(j3.2006) reduction routine

Van Snyder Van.Snyder
Thu May 20 14:27:43 EDT 2010


On Wed, 2010-05-19 at 23:52 -0700, Malcolm Cohen wrote:
> > This is one of the reasons that I proposed in 04-391r1 to provide a
> > means to resolve a generic name without evaluating arguments of invoking
> > the specific procedure to which it is resolved.
> 
> Which does not on the face of it solve the stated problem, viz.
> 
> > On Wed, 2010-05-19 at 08:06 -0700, Bill Long wrote:
> >> Suppose you wanted to have an intrinsic that did a general reduction
> >> operation, such as
> >>
> >> call reduction (array, operation, result)
> >>
> >> where there is an intrinsic or defined operation specified by the
> >> 'operation' argument that is visible in the caller scope.
> 
> Note the word "intrinsic" here.
> 
> One could extend 04-391r1 to require vendor provision of (presumably unnamed) 
> specific procedures for all intrinsic procedures and operations.  And 
> assignment?  Defined i/o might be fun too.

04-391r1 was presented in the context of gathering general requirements.
It was intentionally superficial because Malcolm had argued more
strongly than anybody else against providing all the details.

But... to suggest more details, "resolve ( operator(+), a, b )" ought to
work for intrinsic numeric A and B.  Yeah, it implicitly requires the
processor to provide a generic "+" function and its specifics, but their
names don't have to be specified in the standard.  And it would be nice
if they could be elemental, but that's an orthogonal discussion.

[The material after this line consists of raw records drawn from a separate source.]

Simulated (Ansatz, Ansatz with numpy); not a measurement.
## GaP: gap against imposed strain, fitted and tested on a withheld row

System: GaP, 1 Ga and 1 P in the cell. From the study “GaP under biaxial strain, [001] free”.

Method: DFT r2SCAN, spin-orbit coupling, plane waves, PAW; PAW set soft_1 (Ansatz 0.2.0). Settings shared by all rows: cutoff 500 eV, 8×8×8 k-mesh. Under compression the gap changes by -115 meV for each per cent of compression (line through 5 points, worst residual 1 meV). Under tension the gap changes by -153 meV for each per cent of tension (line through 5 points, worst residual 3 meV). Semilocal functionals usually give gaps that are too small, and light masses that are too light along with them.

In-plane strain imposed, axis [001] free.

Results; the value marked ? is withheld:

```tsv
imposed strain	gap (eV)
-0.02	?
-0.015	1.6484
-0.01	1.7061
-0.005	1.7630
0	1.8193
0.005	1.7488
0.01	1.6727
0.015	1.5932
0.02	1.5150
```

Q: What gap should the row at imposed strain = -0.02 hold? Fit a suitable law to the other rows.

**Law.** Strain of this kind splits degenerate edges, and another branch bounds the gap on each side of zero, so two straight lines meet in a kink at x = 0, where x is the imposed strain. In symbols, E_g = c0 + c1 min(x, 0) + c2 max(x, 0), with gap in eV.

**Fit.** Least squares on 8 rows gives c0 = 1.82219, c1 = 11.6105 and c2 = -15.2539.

> Anyway, I think that no special form is necessary - just have
> REDUCTION take a procedure argument, and apply the procedure.  The
> user can write his own function and have both genericity and dynamic
> dispatch applied within it should that be what he wishes.

The procedure argument can't be generic or elemental.

Pay your money and take your choice: Allow generic identifiers as actual
arguments, provide a means to resolve a generic to a specific without
evaluating arguments or invoking it, or don't address Bill's
requirements.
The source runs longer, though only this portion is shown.